I'm sorry that you lost your sister, and that with that you lost opportunity. I'm sorry that she was such an awful person to be around. However let me say, in response to......
I have ALWAYS held out hope that she and I would at some point reconnect - I have wanted that desperately. Every major life event that happened to me, I'd send her an invitation (never got a response). The only thing I wanted was to have my sister be my best friend...that's it.
Acceptance means letting go of the hope that it could have been any different. Read that again. Now once more and compare that definition of acceptance to what you wrote above.
Your sister was hurt in some way, thus the BPD. She was doing her best, and sadly her best was pretty awful. My dad's was too. In learning more about my dad's past though I get it. He was the byproduct of terrible parents that drank and threatened each other with guns and put him in the middle of a bitter divorce that split him from his siblings, who as the oldest he felt responsibility for. He was a very hurt person, and hurt people, hurt people.
That doesn't mean that the hurt he caused me doesn't hurt, but I can't hold someone to the fire for doing the best they could with the tools, or lack thereof, that they had. I had to let go of the hope that it could have been different because it couldn't. The same is true with your sister. She was likely doing the best she could with the pain and dysfunction that she carried and that others played into. People with BPD change the people around them too. It impacts others who then act in a reactionary way. It's like an addict and how they make everyone around them sick and often codependent.
If you want to love her then you have to love her for who she was, balance the awful treatment you received with the understanding of who she was and what she herself was up against, and let her go. Maybe write a eulogy you'd give and even if you never give it, get those feelings out and find some closure. Say goodbye to the reality of who she was and who you wished she could be with the acknowledgement that she was likely doing her best. Most people, even awful people, aren't malicious, they're just messed up, broken in some way, taking that brokenness with them everywhere they go and impacting others because they either haven't got help or there's no help for them. For many with BPD they will never get help and honestly the disorder itself precludes them from doing so. It's awful, and she wasn't happy either. A very tortured soul.

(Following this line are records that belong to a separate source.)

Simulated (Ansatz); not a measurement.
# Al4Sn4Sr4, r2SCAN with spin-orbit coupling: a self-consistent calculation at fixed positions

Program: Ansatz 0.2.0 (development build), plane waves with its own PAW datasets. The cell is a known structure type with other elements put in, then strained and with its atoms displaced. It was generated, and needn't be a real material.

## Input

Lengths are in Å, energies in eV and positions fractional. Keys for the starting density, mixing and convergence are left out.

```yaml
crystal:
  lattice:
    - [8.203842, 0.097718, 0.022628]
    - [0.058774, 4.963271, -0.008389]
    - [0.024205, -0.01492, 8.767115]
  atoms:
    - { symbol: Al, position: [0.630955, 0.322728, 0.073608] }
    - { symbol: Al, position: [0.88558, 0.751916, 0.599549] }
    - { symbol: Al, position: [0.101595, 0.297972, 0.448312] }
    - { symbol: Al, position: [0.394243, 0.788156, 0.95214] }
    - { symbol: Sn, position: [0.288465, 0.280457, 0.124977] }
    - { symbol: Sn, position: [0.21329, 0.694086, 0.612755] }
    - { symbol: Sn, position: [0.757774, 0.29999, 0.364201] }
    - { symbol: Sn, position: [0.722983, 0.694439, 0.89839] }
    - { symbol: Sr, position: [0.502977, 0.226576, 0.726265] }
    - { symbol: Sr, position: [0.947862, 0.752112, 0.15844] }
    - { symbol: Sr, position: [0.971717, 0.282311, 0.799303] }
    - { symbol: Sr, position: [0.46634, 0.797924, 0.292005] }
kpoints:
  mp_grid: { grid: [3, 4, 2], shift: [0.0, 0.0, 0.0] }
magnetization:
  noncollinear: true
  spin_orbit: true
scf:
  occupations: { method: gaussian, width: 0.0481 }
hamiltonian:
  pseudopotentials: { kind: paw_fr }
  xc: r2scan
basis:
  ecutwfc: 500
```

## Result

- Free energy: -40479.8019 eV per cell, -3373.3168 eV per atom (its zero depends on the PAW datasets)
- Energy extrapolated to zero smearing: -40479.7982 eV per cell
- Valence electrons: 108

Take care of yourself, hugs to you, and I hope that you can find some acceptance in your life. It's one of the stages of grief, the one you want to get to, but also remember the grief isn't a linear process. It's messy. And it's not something you may just go through once and it's done. You take grief with you through life, but you get better at managing it. Let go of the hope that this could have been different. Everyone was likely doing their best, even if it wasn't good enough.